Ankle strain

One thing that’s been bumming me out lately is that as my MOTUC figures age, their ankles get weaker (if they weren’t incredibly weak in the first place). I love ankle articulation, but if it’s going to have a hinge, it really needs detents (for ratcheting). I have Tri-Klops on a shelf over my desk just for fun, and getting him to stand up straight was a huge pain.

I find ball-and-socket ankles are often firmer, for whatever reason. Plus you can do the old clear nail polish trick if they’re not.

Comments now closed (18)

  • why is ankle articulation so damn hit or miss! i have figures on my desk that are strong and fine after years and others that are pretty new that will fall over if not leaning on somebody

      • My Big Red can really only achieve one post standing straight with him leaning forward all the way and his feet counter balancing those loose hips. Once you got him doing crouching poses it's all good though.

  • I used to use clear rubber bands on the ankles of several He-Man figures, but it's noticeable and after a while they become brittle and snap. I'll probably pick up some clear nail polish and try that out.

    • Yeah, I have a clear rubberband around a couple of ankles on my MOTUC guys too. I've tried the superglue technique, but never have great results with it. All that really ends up happening is I have white crusty glue that is visable, and joints that quickly are just as bad as they always were.

  • I totally agree. In fact, I was noticing how many people complained that their Octavia’s had loose ankles, but mine feel fine… When I handle the figure. When she stands, her weight tips them over so easily that they might as well be really loose!

  • I haven't had any problems with my handful of MOTUC figures, but the Silk Spectre I just got either faceplants or tips over backwards constantly. Getting her to stand up is like trying to balance a spinning plate or something.

  • I'm late to the MOTUC party (price was keeping me away until I found some at Big Lots); the looseness of the ankles on a couple of them surprised – & then annoyed – me. Granted, these were older figures, but how was this not fixed after the first batch of figures came out with wonky joints?

    • Yes, cmyaj, you have hit on questions that plagued fans of the MOTUC line for years. If we're paying $30+ (after shipping) for what is described as a high-end collector line, why do we continually have issues like loose ankles? Why can't this be fixed?
      I believe they have gotten better, but the first real improvement was seen with Vikor, three years into the line, but there are still issues with today's figures.

      • Both of the figures with bad ankles that I picked up seem to be using the same parts, which just confounds me even more – if Mattel knew these parts were faulty, why continue to use them not just on the one figure that first had the problem, but to also go on & reuse it throughout the line? Sounds like a bad business practice to me, but it seems (from what I see around the 'net) that this is par for the course from them. I like the figures just fine, otherwise, but I'm kind of leery about putting them up on a shelf for fear that I'll find them shattered on the floor one day.

        Makes me glad I never entertained joining the subscription.
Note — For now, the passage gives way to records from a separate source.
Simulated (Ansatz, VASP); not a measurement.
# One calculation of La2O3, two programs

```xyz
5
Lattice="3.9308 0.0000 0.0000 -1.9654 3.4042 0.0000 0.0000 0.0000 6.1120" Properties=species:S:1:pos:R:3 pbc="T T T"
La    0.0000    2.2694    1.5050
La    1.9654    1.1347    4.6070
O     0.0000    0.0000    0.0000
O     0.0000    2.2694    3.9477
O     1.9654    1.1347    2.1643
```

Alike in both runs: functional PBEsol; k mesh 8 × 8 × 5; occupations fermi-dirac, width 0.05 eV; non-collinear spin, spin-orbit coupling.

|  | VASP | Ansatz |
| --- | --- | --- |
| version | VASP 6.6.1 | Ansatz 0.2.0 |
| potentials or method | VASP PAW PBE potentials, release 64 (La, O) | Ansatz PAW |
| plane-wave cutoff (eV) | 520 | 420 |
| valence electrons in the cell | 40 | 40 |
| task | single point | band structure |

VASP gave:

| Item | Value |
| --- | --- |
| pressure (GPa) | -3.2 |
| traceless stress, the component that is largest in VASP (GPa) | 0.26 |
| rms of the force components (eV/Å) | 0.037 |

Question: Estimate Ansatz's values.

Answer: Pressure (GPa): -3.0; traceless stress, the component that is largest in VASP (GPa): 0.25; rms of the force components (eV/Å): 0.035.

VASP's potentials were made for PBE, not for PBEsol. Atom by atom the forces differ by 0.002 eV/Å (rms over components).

  • There are a number of ways to deal with loose ankles; I'll try to speak to this as best I can, and will provide some links along the way.

    First off, when dealing specifically with MOTUC figures, there is a cheap, easy thing you can try with may tighten up the ankle joints to your satisfaction: Simply heat the joint up with a blow dryer or by dipping it in boiling water, then "pinching" the joint as tightly as you can between your fingers while it cools. If you are in a hurry, the liberal application of cold water will obviously make things go a bit faster. This will not result and a super-tight joint, but it may be enough to suit your particular needs.

    If you want a permanent fix, the first thing you need to learn is how to disassemble your figures, then either the superglue or clear nail polish trick. An excellent disassembly tutorial is available on Figure Realm: http://www.figurerealm.com/viewcustomtutorial.php… Once you can disassembler the ankle joint, you can "paint" the inside of the ankle and/or the disc portion of the joint with clear nail polish or brush-on superglue. I prefer the nail polish method as it is more forgiving of mistakes/slop. Once the polish or glue dries, reassemble and enjoy your figures new, sturdy ankles.

    Note that Figure Realm also has a tutorial on tightening joints with superglue, but I do not recommend their method. That's all I have to say about that.

    Finally, if you aren't comfortable taking your figures apart…well, just don't. You can still apply temporary methods like the rubber band trick mentioned above. Protip: rather than use the clear rubber bands that come with your figures, you can get tiny rubber bands intended for use as hair ties in most department stores. wrap those around and tuck them into the opening in the figure's ankle articulation – you'll lose most of that side-to-side articulation, but the forward/back hinge should tighten up due to the added friction.

    • thanks for posting this DA, i was about to when i saw that you had already. disassembling the joint is the easiest way to make sure you don't get any screw ups like can happen w/ the super glue trick, and it leaves things looking perfect. i know some folks are reluctant to try taking their figures apart, but i swear to all of you, it's easier than you think, and less risky that you fear. the only thing that is really a variable is how warm to get the joint before you pop things apart, and that's easy to judge… if it won't slip pretty easily out of place, it's not warm enough. if you're using the same hand strength you use to break crab shells w/ a cracker, you're not warm enough. the plastic should pull easily, like ripping apart a warm barguette. the cute little barbell in the ankle is much stronger and less flexible that the ankle surrounding it, it should not bend or move hardly at all at the same temp that leaves the leg soft and pliable. hope that helps.

  • I too had issues with my MOTUC collection continually falling off the shelf. I was paranoid that either one of their weapons would break or something. I bought the Grayskull bases, but they didn’t stop them falling over in the Summer heat. So now I utilize small doll stands that connect around the characters waist. Yes it is noticeable, but now my characters never fall over and I can place them in some fairly dynamic poses.

  • Here's something funny. When I first read this article, I thought you wrote "Tri-Flops." 😀

  • I use adhesive putty to strengthen the ankles. I tried most of these ideas mentioned before, and found this was cheapest and easiest, and best of all you can remove it with no harm to the figure. It costs under $3 for a package and I simply cut teeny little slices out with an Xacto- like paper thin- and push it into place (and out of sight) with a toothpick. Use small bits until it's tightened. I've been using the white Scotch brand stuff ($3) since 2005 and it doesn't seem to break down or discolor like Blue Tac. Plus you can easily get it out with unwaxed dental floss and a toothpick.